123 Briggs, Ellis O.

Memorandum of Conversation, by the Ambassador to Czechoslovakia (Briggs)1

secret

The President received me at 12:00 noon today and immediately asked how I was getting on in Czechoslovakia. I replied that I found the job absorbing, challenging, and at times frustrating. I described what I meant by those terms, emphasizing that Czechoslovakia is governed by a group of tough Moscow-trained Czech communists who play for keeps, and whose primary loyalty is toward the Kremlin rather than Czechoslovakia. The country is being remade in terms of Russian rather than Czechoslovak interests. Moreover, pursuant to this same design, the Embassy in Prague had been exposed to very considerable pressure and to demands against us, based on false charges.

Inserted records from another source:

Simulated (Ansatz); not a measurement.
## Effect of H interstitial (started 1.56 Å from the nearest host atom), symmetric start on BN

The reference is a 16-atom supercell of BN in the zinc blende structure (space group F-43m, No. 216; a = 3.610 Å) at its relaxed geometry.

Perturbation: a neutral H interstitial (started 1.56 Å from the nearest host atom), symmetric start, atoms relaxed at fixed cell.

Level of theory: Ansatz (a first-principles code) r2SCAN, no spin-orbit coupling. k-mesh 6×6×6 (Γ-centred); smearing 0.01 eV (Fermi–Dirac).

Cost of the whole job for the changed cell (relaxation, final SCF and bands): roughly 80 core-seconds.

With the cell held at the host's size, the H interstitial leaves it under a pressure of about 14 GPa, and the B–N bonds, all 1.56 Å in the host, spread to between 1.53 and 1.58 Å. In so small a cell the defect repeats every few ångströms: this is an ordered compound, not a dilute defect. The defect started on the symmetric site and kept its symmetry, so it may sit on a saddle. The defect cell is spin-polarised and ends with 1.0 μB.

After outlining our various difficulties leading to expulsion of personnel, I observed that in my opinion we had managed “to give as much as we had received”, or at least to give the impression that we were not “taking abuse lying down”—to which the President stated that he was “glad to hear that”.

The President asked what I thought chances were for the development of a resistance movement in Czechoslovakia, and I replied that to my regret I considered them rather small. The Czechs have many fine and admirable qualities and as individuals are capable of acts of great personal valor, but as a nation they appear more inclined to bow their heads before a storm than to oppose by acts of resistance the continuation of a situation which to the vast majority of them must appear unhappy in the extreme. We should not, therefore, count on [Page 573] any strong Czech anti-Communist movement, although in the event of a general upheaval (which many Czechs would apparently welcome) the majority of the people of the country would unquestionably be on the side of the West.

The President showed considerable interest in our reduced Embassy operations and on learning that one of the points which I had desired to discuss in Washington had been the maintenance of our diplomatic mission in Prague, he stated emphatically that in his opinion the Embassy ought to be maintained for as long as it is possible to do so. The President expressed himself forcefully in that connection.

I had an opportunity to express to the President my high opinion of the work being done by the Voice of America, indicating that the contribution which the Mission in Prague is able to make toward the effectiveness of VOA appeared to me to be one of our major functions at the present time.

Before taking leave, I asked the President’s permission to make a statement to the correspondents to the effect that we had discussed developments in U.S.-Czechoslovak relations during the year since the presentation of my credentials, and that I had expressed to the President the belief that notwithstanding certain actions taken by the Czech Government a few months ago, the vast majority of the people of Czechoslovakia maintain, and will continue to maintain, feelings of friendship for the United States and for the American people—feelings which are reciprocated by the citizens of this country. The President authorized me to make a statement to that effect, and when I emerged from his office, where approximately a dozen correspondents were waiting, I did so. In reply to questions, I also informed the correspondents that at the conclusion of nearly two weeks of consultation in Washington I was going to New York for a few days at Lake Success, and that after a week of vacation in Maine would sail early in December to return to my post.

[
Ellis O. Briggs
]
  1. Ambassador Briggs returned to Washington in early November 1950, for a period of consultation.